Brexit or Bremain? It’s an impossible topic to avoid, and polls have so far failed to pin down a clear winner. On 23rd June, Britons will be voting on a land-mark decision on whether or not the UK remains in Europe or leaves to stand on its own.
There has been much debate over what the outcome will mean for businesses, and the decision could bring major changes to the way business owners conduct their companies both in and outside the EU.
Many believe the Government are using the ‘fear factor’, positioning the vote as Stability and Prosperity (Remain) or Crisis and Disaster (Leave). Whilst many companies may agree with this, backlash from speaking out against the Scottish referendum has left them nervous to speak up, and businesses this time are being more discreet as they are conscious not to appear biased. According to a survey by YouGov in February 2016, 96% of big businesses want to stay in Europe, but only 47% of SMEs agreed.
Opposing letters have been sent by both the Remain and Stay camps, and we take a look at some of the arguments from these companies.
Vote Remain Camp
Innocent Drinks founder Richard Reed has thrown his weight behind the campaign for Britain to stay in the EU by sending a letter signed by over 200 entrepreneurs to The Times in February. The letter had the backing of a large number of companies including Skype, Net-a-Porter, Jack Wills, and Lastminute.com and the campaign is chaired by Ocado Chairman and former Marks & Spencer CEO, Lord Rose. The letter expressed that Brexit would cause ‘economic’ shock, as well as being incredibly damaging to start-up companies. As it stands, start-up companies benefit from “being able to do business within Europe’s single market of 500 million consumers, with one set of regulations across 28 countries, and the ability to recruit the brightest people here and across Europe”. Although it is unknown what would happen to these regulations if Britain were to leave the EU, it is undeniable that free trade deals with EU countries will become void and will have to be re-negotiated. It is uncertain whether the new terms will as beneficial and it has also been argued that the UK no longer has the experience of negotiating trade agreements alone nor at the level needed.
Sir Terry Leahy, Justin King, Marc Bolland and Sir Ian Cheshire, the former heads of Tesco, Sainsbury’s, Marks & Spencer and B&Q, have also written a letter warning of Brexit, published for “Britain Stronger in Europe”. They claim the move could prove “catastrophic” for millions of families and believe that exiting “would hit consumers the hardest” as prices and inflation would rise. It would damage the strong relationships companies have built with their EU supplier partners, and the broader innovation and digital agenda. The letter also claimed that a Leave vote “would probably mean further depreciation of the pound, driving up the price of imported goods for consumers”, a point that HSBC have backed up, agreeing that leaving Europe could wipe 20% off the pound.
Vote Leave Camp
However, there are plenty of businesses that back Brexit, and the Vote Leave campaign published their own letter, signed by a similar number of business leaders, including JD Wetherspoon founder Tim Martin, luxury hotelier Sir Rocco Forte and Luke Johnson, Chairman of café chain Patisserie Valerie. Tim Martin argued it would be better for business “if we regain control of our own laws and economy” and “in many respects” EU membership has harmed his company. Martin has even gone as far as printing 200,000 beer mats for his pub chain calling for the UK to leave the EU!

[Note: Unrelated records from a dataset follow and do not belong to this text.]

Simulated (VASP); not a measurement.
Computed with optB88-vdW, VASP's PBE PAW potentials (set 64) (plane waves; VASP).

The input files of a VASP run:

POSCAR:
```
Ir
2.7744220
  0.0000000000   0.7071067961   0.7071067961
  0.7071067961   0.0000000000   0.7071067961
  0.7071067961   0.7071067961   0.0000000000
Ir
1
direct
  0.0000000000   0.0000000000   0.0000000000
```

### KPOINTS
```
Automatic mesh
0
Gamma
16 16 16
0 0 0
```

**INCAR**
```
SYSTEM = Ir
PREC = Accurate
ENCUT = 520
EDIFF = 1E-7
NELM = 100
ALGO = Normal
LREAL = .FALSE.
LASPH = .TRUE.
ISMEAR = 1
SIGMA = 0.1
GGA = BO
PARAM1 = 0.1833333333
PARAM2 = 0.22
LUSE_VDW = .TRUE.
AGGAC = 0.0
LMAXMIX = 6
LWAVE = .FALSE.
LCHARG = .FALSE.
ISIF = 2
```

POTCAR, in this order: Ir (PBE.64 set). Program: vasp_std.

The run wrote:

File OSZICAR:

The EU is often considered responsible for unnecessary red tape, making it more difficult and expensive for British businesses to operate freely. Leaving Europe would free up some of these regulations, helping businesses to operate under their own direction and as they see best.
Some companies have not aligned themselves to a camp, and believe that the outcome will not affect them. Chief Executive of Primark-owner Associated British Foods, George Weston, believes that they would not be damaged by Brexit and it “isn’t a major threat to us one way or the other”. Weston added that they have a natural hedge between euro and sterling earnings and do not move much manufactured food product between the Eurozone and the UK as their supply chains are local. Changes in tariffs or currency are therefore not expected to affect AB Foods.
Dave Lewis of Tesco has also commented that it should be a “matter for the British people to decide” and he will not be commenting on his own thoughts. George Osborne remarked that he does worry about “people on both sides treating this as a public relations campaign rather than as a debate on the future of our country” and people are “inclined to exaggerate because they feel they are selling a position”.
With large corporations divided on this issue, it is clear to see the difficulty in predicting the outcome of the referendum!